Corker has a spotty history as a Trump nemesis. As Trump wrapped up the 2016 Republican nomination, Corker praised the bilious billionaire for “challenging the foreign policy establishment.” And after the election, he allowed himself to be considered for secretary of State.
Flake, with one of the most right-wing voting records in the Senate, is also an unlikely leader of the anti-Trump resistance. While he pointedly refused to endorse Trump during the 2016 campaign, Flake is disciple of Barry Goldwater and entitled his recent book, in Goldwater fashion, “Conscience of a Conservative.”
What many liberals forget is that most of the heroes of the drive to remove Richard Nixon from office had similarly flawed records.
Sam Ervin, the legendary chairman of the Senate Watergate committee, had been a leader of Southern filibusters against civil rights legislation. And during the final days, Goldwater himself was one of the Republican elder statesmen who told Nixon in August 1974 he had to resign for the good of country.
As long as the Republicans control both chambers of Congress, Democrats will remain bystanders in any attempt to contain the nation’s chaos theory president who governs through temper tantrums. If Congress reasserts its constitutional prerogatives in an ongoing struggle with Trump, it will be because Republicans like Corker, Flake and McCain will have led the way.
In a sense, Flake’s speech was reminiscent of another address by a first-term Republican senator — Margaret Chase Smith, who took on smear artist Joseph McCarthy in 1950. While senior legislators nervously worried about retaliation from the guttersnipe Wisconsin Republican, Smith bravely denounced McCarthy for turning the chamber into “a forum of hate and character assassination.”
There is a temptation to view the current apostasy in narrow legislative terms. The latest Trump fusillade at Corker was triggered, in part, by the Tennessee senator’s insistence that he will not vote for any tax cut legislation that increases the deficit.

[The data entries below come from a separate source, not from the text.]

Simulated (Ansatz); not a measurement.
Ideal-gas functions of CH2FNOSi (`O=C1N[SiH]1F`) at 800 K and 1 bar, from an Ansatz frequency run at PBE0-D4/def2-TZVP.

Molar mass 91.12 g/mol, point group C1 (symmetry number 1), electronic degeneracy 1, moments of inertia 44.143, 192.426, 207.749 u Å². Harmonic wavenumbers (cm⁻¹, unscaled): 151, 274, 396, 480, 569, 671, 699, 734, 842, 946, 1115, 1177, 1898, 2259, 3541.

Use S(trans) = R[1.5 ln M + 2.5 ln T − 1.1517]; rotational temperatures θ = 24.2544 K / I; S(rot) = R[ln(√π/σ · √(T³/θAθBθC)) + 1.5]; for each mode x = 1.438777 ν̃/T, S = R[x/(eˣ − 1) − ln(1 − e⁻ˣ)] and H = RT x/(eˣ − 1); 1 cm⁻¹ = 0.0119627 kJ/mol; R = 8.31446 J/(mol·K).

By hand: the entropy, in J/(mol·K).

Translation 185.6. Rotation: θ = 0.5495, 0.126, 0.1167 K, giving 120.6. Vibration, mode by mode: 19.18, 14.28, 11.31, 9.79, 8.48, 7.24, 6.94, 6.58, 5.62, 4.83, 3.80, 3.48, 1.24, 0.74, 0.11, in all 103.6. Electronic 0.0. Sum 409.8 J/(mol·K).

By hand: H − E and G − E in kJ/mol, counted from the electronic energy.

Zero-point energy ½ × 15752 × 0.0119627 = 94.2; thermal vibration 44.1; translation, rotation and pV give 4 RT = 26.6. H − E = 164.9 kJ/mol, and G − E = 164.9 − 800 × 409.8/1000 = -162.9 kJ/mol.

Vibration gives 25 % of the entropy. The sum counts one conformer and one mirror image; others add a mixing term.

With the Republicans practicing imaginative bookkeeping by claiming that a projected $1.5 trillion tax loss would be miraculously paid for by economic growth, Corker’s balanced-budget purity will likely cost the GOP a vote they can little afford to lose. Flake, on the other hand, has always been a loyal Republican on economic issues like tax cuts.
But that kind of small-bore vote-counting misses the larger point: Two respected Republican senators loudly broke with Trump on the same day.
McConnell weighs in
Tellingly, when Flake finished, Mitch McConnell rose not to defend Trump, but instead to say, “We’ve just witnessed a speech from a very fine man, a man who clearly brings high principles to the office every day.”
McConnell, of course, has been Trump’s enabler from the beginning, believing that tax cuts and partisan advantage trump any shred of principle. It would be a miracle of biblical proportions if McConnell somehow was inspired by his GOP colleagues. But the Watergate years were also a time of stunning turnabouts.
The first test of the new realities in the Senate will come next Monday when Corker presides over a Foreign Relations hearing featuring Rex Tillerson and James Mattis. And McCain, of course, chairs Armed Services. Maybe Trump is about to learn the power of Senate committee chairmen with a mission to tamp down an out-of-control president.